Why Africentric Schools are a good idea

A number of years ago, a Black candidate for City council was denounced in the riding where he was running  for describing the chasm that existed between the Police and the (mainly) Black residents. Residents, he said, view the police as an “occupying army.”

The reaction in Toronto to his comment was a little like the divide that happened with the O.J. trial. Whether you nodded in recognition or shook your head in disbelief probably lined up with your racial background and your understanding of racism. It was one of the singular times that a bare racial divide in Toronto showed.

At a recent community consultation, parents at a school in the Beach, a  “white ethnic enclave,”  worried about the lack of diversity in their schools. They knew their children were not building skills for cultural competancy. And, the answer is larger than putting on a potluck and dressing up in national costumes, “saris and samosas,” as one author put it.

Race & racism is back on the public agenda with the establishment of an Africentric, or Black-focused, schools. However, this recent debate has not been so sharply divided along racial lines. Indeed, the “chattering classes” are torn around this issue.

Instead, we saw the school board’s white Chair, Director and half its school trustees  champion the initiative as a (partial) solution to address high drop-outs rates for Black students.

Opposition to the establishment of the schools centred around two arguments: abhorrence of anything that might move us back to the pain-filled days of segregation, and, secondly,  a worry that the establishment of the schools will absolve the Board of its obligation to teach all students equitably. These were well-argued positions put forward by progressive peoples.

Absent, also, from the call for Africentric schools were students. In fact the two student trustees stated that they would have voted against the motion if they had a vote. This worried me at first, but I think they are following the arc that many of us do – who wants to believe that the world is shaped by issues of race, especially as one begins to move into it?

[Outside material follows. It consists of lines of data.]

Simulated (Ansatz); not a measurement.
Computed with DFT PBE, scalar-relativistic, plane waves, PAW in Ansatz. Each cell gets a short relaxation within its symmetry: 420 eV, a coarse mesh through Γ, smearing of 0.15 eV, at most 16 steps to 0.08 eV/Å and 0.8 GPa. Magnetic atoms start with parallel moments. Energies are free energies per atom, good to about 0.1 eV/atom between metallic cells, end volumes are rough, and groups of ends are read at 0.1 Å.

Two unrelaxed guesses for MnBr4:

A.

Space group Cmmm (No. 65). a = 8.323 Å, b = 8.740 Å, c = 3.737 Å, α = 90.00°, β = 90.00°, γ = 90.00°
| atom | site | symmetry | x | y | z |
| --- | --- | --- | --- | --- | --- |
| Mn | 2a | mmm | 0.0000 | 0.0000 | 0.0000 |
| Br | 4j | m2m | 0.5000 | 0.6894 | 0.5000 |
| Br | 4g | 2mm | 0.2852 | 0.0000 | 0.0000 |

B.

Others who argued against the schools are those who have been successful, by mainstream standards. People like Lincoln Alexander. Holding onto a more monolithic view multiculturalism works for those who can afford it – most of the time.

These are valid points, made by many of my progressive friends, that establishing these schools moves towards segregation and separation, a trend which Canadians have fought, and that it relieves the system of a wider responsibility.

So let’s examine the objections to an Africentric school:

I do believe that the backlash to Africentric schools has come because of the fear of the painful historical realities of segregation. The backlash has come when, perhaps all so Canadian, when a model has been proposed that reverberates with a painful American history. This proposal reminds us of that shameful history and makes people nervous, and there is no doubt that segregation is a mistake.

However segregation is enforced separation. Africentric schools are not forced on unwilling people, and they are not exclusive. Anyone, by their choosing, may attend.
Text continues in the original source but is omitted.